How to filter and postprocess¶

The postprocess module re-filters the VCF after excluding flagged samples and applying site-level quality filters.

For the rationale behind each filtering step, see Filtering philosophy.

Enable postprocessing¶

In your config.yaml, set the postprocess module to enabled:

modules:
  postprocess:
    enabled: true

Then re-run snpArcher. Snakemake detects that the postprocess rules are now required and runs only the new steps.

Exclude samples¶

Sample exclusions are managed through a sample metadata file, separate from the main sample sheet.

1. Create the metadata file¶

Create a CSV file with at least sample_id and exclude columns:

sample_id,exclude
bird_1,false
bird_2,false
bird_3,true
bird_4,false
bird_5,true

Set exclude to true for any sample you want removed from the postprocessed VCF. The sample_id values must match entries in your main sample sheet.

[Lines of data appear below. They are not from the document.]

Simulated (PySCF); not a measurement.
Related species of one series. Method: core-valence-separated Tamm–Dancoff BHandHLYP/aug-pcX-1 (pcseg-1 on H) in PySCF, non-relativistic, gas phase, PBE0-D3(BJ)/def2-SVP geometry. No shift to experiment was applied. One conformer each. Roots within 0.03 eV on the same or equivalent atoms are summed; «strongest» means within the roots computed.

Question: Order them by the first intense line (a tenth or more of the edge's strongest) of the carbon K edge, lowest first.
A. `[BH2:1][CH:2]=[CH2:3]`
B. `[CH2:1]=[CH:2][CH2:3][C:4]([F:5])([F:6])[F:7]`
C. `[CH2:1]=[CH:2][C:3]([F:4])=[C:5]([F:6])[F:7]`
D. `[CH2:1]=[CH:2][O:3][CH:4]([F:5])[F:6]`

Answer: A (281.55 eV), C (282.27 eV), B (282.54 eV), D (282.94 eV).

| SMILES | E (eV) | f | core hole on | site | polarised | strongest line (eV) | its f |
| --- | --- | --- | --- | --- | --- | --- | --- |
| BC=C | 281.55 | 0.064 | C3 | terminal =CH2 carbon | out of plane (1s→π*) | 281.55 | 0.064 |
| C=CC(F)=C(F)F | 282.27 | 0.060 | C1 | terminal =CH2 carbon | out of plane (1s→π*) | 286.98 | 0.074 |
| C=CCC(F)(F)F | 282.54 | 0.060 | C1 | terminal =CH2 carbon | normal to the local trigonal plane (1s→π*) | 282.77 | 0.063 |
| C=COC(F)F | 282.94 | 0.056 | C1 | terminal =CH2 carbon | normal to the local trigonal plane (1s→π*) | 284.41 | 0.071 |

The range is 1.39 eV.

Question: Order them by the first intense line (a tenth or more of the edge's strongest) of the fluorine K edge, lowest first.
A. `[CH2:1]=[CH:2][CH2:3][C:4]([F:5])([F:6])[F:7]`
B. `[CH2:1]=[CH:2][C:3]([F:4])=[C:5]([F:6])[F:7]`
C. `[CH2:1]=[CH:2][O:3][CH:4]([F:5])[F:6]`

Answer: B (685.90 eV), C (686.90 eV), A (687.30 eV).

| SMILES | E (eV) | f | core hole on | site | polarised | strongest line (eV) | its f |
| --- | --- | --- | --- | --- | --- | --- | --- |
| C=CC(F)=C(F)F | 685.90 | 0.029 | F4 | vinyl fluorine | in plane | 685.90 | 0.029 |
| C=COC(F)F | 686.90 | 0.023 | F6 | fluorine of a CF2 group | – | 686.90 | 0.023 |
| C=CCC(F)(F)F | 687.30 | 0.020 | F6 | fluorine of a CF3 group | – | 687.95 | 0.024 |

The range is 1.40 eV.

2. Point config to the metadata file¶

Add the sample_metadata path to your config.yaml:

sample_metadata: "config/sample_metadata.csv"  # <-- change this

Tip

The metadata file can also include optional columns used by other modules:

lat, long (numeric): geographic coordinates for the QC map panels.

Configure site-level filters¶

The modules.postprocess.filtering block controls which sites are retained in the clean VCF:

modules:
  postprocess:
    enabled: true
    filtering:
      contig_size: 10000  # <-- exclude contigs smaller than this (bp)
      maf: 0.01  # <-- minimum minor allele frequency
      missingness: 0.75  # <-- maximum fraction of missing genotypes per site
      exclude_scaffolds: "mtDNA,Y"  # <-- comma-separated scaffold names to remove

Filter descriptions¶

Filter	Default	Effect
`contig_size`	`10000`	SNPs on contigs/scaffolds this size or smaller are excluded.
`maf`	`0.01`	SNPs with minor allele frequency below this threshold are excluded.
`missingness`	`0.75`	SNPs where more than this fraction of genotypes are missing are excluded.
`exclude_scaffolds`	`"mtDNA,Y"`	SNPs on these scaffolds are excluded entirely. Comma-separated, no spaces.

Tip

For many organisms, you will want to exclude sex chromosomes and mitochondrial scaffolds. For example, for a ZW bird: exclude_scaffolds: "Z,W,mtDNA".

Intersect with callable sites¶

If callable sites are enabled (the default), the postprocess module automatically intersects the VCF with the callable sites BED file, restricting the clean VCF to regions that pass both coverage and mappability filters.

If you disabled callable sites, the postprocess module will warn and skip this intersection step.

To configure callable sites thresholds, see How to configure your run.

Output files¶

After postprocessing, the following files are produced in results/postprocess/:

File	Description
`filtered.vcf.gz`	VCF after removing excluded samples and sites failing hard filters or with ref=N or AF=0.
`clean_snps.vcf.gz`	Biallelic SNPs from the filtered VCF, after applying missingness, MAF, callable-site, and scaffold-exclusion filters.
`clean_indels.vcf.gz`	Indels from the filtered VCF, after applying the same filters.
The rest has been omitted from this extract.